Section 60I certificates for family dispute resolution
This page is about certificates that can be issued by a family dispute resolution (FDR) practitioner. Most of these are issued under section 60I of the Family Law Act 1975 (Cth) (Family Law Act) and the Family Law (Family Dispute Resolution Practitioners) Regulations 2025 (the FDR Regulations).
In some instances in Western Australia, a certificate is issued under the Family Court Act 1997 (WA) (Family Court Act). This is called a section 66H certificate. Unless stated otherwise, the information on this page refers to both 60I and 66H certificates.
This page contains general information only and is not intended as legal advice. Some information is relevant to families and some to accredited FDR practitioners.
If FDR practitioners are unsure whether they should issue a certificate or what category of certificate to issue, they should seek legal advice from the Family Relationship Advice Line on 1800 050 321.
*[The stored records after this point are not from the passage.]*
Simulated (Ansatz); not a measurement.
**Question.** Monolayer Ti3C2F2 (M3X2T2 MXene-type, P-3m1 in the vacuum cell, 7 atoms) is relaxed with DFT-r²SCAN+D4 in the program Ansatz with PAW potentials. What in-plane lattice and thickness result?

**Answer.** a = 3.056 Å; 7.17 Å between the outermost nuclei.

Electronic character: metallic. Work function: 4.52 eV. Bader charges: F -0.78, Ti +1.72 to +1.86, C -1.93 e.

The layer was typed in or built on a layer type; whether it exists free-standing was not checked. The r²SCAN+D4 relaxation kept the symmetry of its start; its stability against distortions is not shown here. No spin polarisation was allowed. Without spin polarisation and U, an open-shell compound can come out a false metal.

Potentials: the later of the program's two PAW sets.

Certificate templates and information sheet
Download the section 60I and section 66H certificate templates
The department has published blank section 60I and 66H certificates, and an information sheet for practitioners to give to parties when issuing a certificate. Visit the Family dispute resolution certificate templates page to download them.
Purpose of the section 60I certificate
The law requires separating families who have a dispute about children to make a genuine effort to try to sort it out through FDR. Most people can work things out and don’t need to go to court to have matters resolved. Where FDR has failed (or was not appropriate in the situation), an accredited FDR practitioner can issue a section 60I certificate.
Section 60I certificates allow people to file an application in court. This is the sole purpose of these certificates. They cannot be used as evidence. FDR practitioners should clearly explain this to their clients. They should also explain that the courts may award costs against a party on the basis of failing to attend FDR or not making a genuine effort.
Only accredited FDR practitioners can issue section 60I certificates.
FDR practitioners cannot amend the wording of a certificate or record comments on the certificate, other than a short summary of the matters in dispute. They may remove, delete or strike through the categories that do not apply to that particular certificate. They should select one category only.
FDR practitioners are not required to provide the court with any additional information (including reasons) about why they have issued a particular certificate.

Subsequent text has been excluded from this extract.